Science is the life-blood of modern living. Knowledge generation of the natural world is becoming a highly competitive endeavor among the nations and in this, science funding is often touted as a marker of social advancement.

Paltry state of India’s R&D expenditure: India’s curiosity driven basic research is primarily sustained by direct funding from the government, as there is negligible participation from private players. But, government’s expenditure remains static and hovers between 0.6% – 0.8% of GDP for over a decade, way below the US, China, Japan & EU countries. India’s global R&D expenditure has remained static at 1-3% of the global total.

The budgetary allocations has shown a consistent decline over the last several years. Much of the total funding goes to few institutions like DRDO, Dept. of Space, Atomic Energy, while the rest are starved of funding. The current financial year (2022-23) is no exemption, with the Union Ministry of S&T earmarking Rs. 14,217 crore – a drop of 3.9% from last year. While the funding trend has remained frozen, the number of Universities has jumped from 752 to 1016, and doctoral degrees escalated from 10,111 to 24,474. This shows that available number of people willing to take scientific work as career option has enlarged exponentially.

This state of under-funding is reflected in the low proportion of qualified researchers in India. Acc. to World Bank, India has 255 researchers/million people in 2017 – a miniscule fraction of the total population. Compared to 111 in US and 423 in China, India has only 15 researchers per 1,00,000 population.

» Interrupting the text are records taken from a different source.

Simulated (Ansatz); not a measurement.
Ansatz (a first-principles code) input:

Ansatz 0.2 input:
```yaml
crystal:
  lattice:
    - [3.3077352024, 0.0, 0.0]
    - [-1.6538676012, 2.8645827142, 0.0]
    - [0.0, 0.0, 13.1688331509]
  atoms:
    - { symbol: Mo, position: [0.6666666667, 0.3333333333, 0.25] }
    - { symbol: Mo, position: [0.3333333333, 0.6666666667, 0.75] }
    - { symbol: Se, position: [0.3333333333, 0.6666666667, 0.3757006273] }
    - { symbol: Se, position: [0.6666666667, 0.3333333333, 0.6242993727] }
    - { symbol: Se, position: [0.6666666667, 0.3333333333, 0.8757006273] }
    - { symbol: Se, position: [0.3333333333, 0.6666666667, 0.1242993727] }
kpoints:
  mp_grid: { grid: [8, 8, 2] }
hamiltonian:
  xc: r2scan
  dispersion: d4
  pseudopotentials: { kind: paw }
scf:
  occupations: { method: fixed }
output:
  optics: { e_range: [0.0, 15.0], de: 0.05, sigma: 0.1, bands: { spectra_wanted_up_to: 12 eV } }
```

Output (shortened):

Government initiative taken: realizing the demand & potential of this sector, the 2021-22 budget offered Rs. 10,000 crore every year starting from 2021, over the next 5 years. This new funding agency called National Research Foundation (NRF) is envisaged to boost university science research, as well as work in social sciences. This new idea is also in sync with the vision stated in National Education Policy 2020 – providing a reliable base of merit-based but equitable peer-reviewed research funding, helping to develop a culture of research in the country.

India also plans to invest Rs. 4000 crore over the 5 years in deep-ocean research and biodiversity conservation and promised four centers for virological research and commitment to developing hydrogen energy. The NRF, an autonomous body, is expected to bring thousands of colleges & universities under its ambit, creating a forum for democratization of the knowledge base.

What can be done ?: a lack of continuity in government policy towards science funding is a huge deterrent in achieving the fullest potential of scientific research. To unleash the fullest potential, a vibrant & responsive financial system is required, which is not only autonomous but participatory too. India must choose to break the bureaucratic barriers and develop innovative ways to help basic research flourish. India cannot aspire to be a global leader in scientific research if enough funds are not put in by committing to raise spending to at least 1% of GDP. It is also important for private players’ to come in and government should incentivize them. The promise to set up an independent NRF and related financial commitments need faster realization. Also, upgradation of SERB (Science Engineering Research Board) is needed to create a dynamic R&D ecosystem, which India lacks today.